Getting Started#
To get access to your Trainy: Konduktor clusters, work with your account manager to add all devices that
will require cluster access as client configurations in ~/.sky/config.yaml
.
Trainy provides isolated access to clusters via Tailscale, which you
will need to install on your development machine.

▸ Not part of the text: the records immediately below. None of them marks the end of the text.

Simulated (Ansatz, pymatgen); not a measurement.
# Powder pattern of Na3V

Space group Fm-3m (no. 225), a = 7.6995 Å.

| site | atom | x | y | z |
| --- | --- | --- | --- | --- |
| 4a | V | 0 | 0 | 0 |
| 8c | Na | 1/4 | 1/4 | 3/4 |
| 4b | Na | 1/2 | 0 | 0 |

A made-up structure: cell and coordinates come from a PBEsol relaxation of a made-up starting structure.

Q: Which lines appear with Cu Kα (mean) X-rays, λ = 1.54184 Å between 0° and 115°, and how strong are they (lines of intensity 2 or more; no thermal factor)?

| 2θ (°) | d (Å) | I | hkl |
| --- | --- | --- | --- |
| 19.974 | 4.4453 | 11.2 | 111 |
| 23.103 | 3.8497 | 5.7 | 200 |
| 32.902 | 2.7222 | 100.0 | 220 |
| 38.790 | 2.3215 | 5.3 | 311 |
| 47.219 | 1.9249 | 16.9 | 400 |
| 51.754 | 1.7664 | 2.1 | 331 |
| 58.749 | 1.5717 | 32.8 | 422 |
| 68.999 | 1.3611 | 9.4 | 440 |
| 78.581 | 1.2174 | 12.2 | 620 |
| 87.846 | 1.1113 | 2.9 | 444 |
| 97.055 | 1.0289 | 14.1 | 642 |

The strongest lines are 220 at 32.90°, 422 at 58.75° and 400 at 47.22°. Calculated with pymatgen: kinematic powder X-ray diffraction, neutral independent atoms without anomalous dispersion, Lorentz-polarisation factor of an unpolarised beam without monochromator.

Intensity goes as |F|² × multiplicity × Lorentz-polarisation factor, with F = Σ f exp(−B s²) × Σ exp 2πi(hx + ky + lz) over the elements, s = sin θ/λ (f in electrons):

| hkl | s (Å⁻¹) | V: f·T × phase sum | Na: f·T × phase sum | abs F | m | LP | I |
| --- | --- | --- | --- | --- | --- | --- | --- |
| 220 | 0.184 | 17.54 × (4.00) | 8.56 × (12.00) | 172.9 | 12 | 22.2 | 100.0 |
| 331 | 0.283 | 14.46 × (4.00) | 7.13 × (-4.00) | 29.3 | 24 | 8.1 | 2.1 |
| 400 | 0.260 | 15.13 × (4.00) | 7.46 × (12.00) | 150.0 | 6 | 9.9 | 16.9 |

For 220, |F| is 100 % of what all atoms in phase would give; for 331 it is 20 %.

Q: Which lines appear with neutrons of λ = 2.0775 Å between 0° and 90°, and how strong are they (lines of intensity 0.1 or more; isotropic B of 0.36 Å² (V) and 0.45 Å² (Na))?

You can see and connect to the clusters you have access to with:
# list clusters
$ tailscale status
100.85.126.7 awesomecorp-laptop awesomecorp-laptop.taila1933c.ts.net macOS -
100.95.60.42 awesomecorp-gke1 tagged-devices linux idle, tx 39656 rx 1038824
100.90.169.2 awesomecorp-gke2 tagged-devices linux -
# configure connection to a cluster
$ tailscale configure kubeconfig awesomecorp-gke1
# check that k8s credentials work
$ sky check
Checking credentials to enable clouds for SkyPilot.
Kubernetes: enabled
Once you are connected, you can start running jobs <usage/quickstart.html> on your cluster.
Node Specifications#
Trainy managed Konduktor comes with clusters preconfigured and validated with the right drivers and software for running workloads on GPUs enabled with high-performance networking so you can start training at scale without having to configure, autoscale, upgrade GPU infrastructure. The following clouds support autoscaling:
GCP (a3-ultragpu), H100-80GB-MEGA:8, 1.6Tbps, 192vCPUs, 1TB RAM, 2TB disk - Available ✅
AWS on-demand/spot support, H100:8 3.2Tbps - In progress 🚧
Azure on-demand/spot support, H100:8 3.2Tbps - In progress 🚧
On our autoscaling clusters, for now we only support H100:8
or H100-80GB-MEGA:8
instances, which
can be requested as.
num_nodes: 2 # scale up number of nodes
resources:
image_id: docker:nvcr.io/nvidia/pytorch:23.10-py3 # specify your image
accelerators: H100-80GB-MEGA:8 # specify the right gpu type
cpus: 192+ # 192 CPUs
memory: 1000+ # 1TB of RAM
cloud: kubernetes
labels:
kueue.x-k8s.io/queue-name: user-queue # this is assigned by your admin
kueue.x-k8s.io/priority-class: low-priority
Warning
Trainy instances are ephemeral and will be autoscaled down in 10 minutes of idling. Be sure if you are running stateful applications like model training to instrument your application to regularly retrieve and back up to object storage (S3, GCS, Azure Blob, Cloudflare R2, etc.)